When using this technique a few years ago, the first author was shocked that not one student in a relatively large undergraduate course had jotted down the important information needed to answer a question. What had happened? Well, with just a little reflection and enthusiastic input from the students, he realised that he had accidentally skipped this important information in the prior lecture. So, incomplete notes can provide formative information about your lecturing as well as students' note taking.

6. Does the medium matter for note taking?

In the past 10 years, we've seen more students using laptops to take notes. In a recent survey, about 50 percent of college students from a large public university in the US reported using laptops to take notes (see Morehead et al, 2019).

But should your students do this, or should you insist that they use a pen and paper and leave their laptops turned off?

Before we consider the subtleties of answering this question, we will provide our best answer, which may be a bit disappointing for those who desire an authoritative recommendation. Namely, a sufficient amount of evidence is not available to make a definitive decision on whether laptops should be invited into the classroom or banned from it. Nevertheless, understanding current evidence can help you make an informed decision about what to do.
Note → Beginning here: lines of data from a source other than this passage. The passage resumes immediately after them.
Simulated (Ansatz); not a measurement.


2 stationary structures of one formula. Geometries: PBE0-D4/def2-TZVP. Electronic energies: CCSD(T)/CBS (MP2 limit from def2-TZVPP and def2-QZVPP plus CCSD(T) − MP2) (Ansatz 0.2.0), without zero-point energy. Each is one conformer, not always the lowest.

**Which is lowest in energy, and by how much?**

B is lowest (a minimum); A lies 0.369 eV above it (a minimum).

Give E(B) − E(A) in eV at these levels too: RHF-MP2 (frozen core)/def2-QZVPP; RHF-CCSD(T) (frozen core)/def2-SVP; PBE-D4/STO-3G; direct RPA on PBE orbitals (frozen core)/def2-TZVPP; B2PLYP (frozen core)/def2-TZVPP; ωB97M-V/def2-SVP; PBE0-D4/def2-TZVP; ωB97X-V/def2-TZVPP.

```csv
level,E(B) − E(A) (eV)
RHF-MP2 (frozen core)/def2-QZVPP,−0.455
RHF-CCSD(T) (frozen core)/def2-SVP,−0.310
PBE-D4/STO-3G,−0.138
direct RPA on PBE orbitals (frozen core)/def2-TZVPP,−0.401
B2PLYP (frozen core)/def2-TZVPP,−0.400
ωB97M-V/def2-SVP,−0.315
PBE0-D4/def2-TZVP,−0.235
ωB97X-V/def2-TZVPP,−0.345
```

Consider an article by Mueller and Oppenheimer (2014), which is titled "The pen is mightier than the keyboard: advantages of longhand over laptop note taking", which has led some media outlets to make rather bold (and, as we realise now, premature) claims, such as: "Attention students: put your laptops away" (from National Public Radio: Education) and "To remember a lecture better, take notes by hand" (from The Atlantic).

When we closely scrutinise this research, it turns out not to be that relevant to making any strong claims about how best to take notes for real classes. To understand why, we offer a brief primer about how this research on note taking was conducted.

In a typical experiment on note taking, students will watch a lecture of some sort and take notes either by typing on a laptop or by longhand using a pen and paper. After the lecture, the students will perform other tasks for 15 minutes or so, and then will be tested on the content in the lecture.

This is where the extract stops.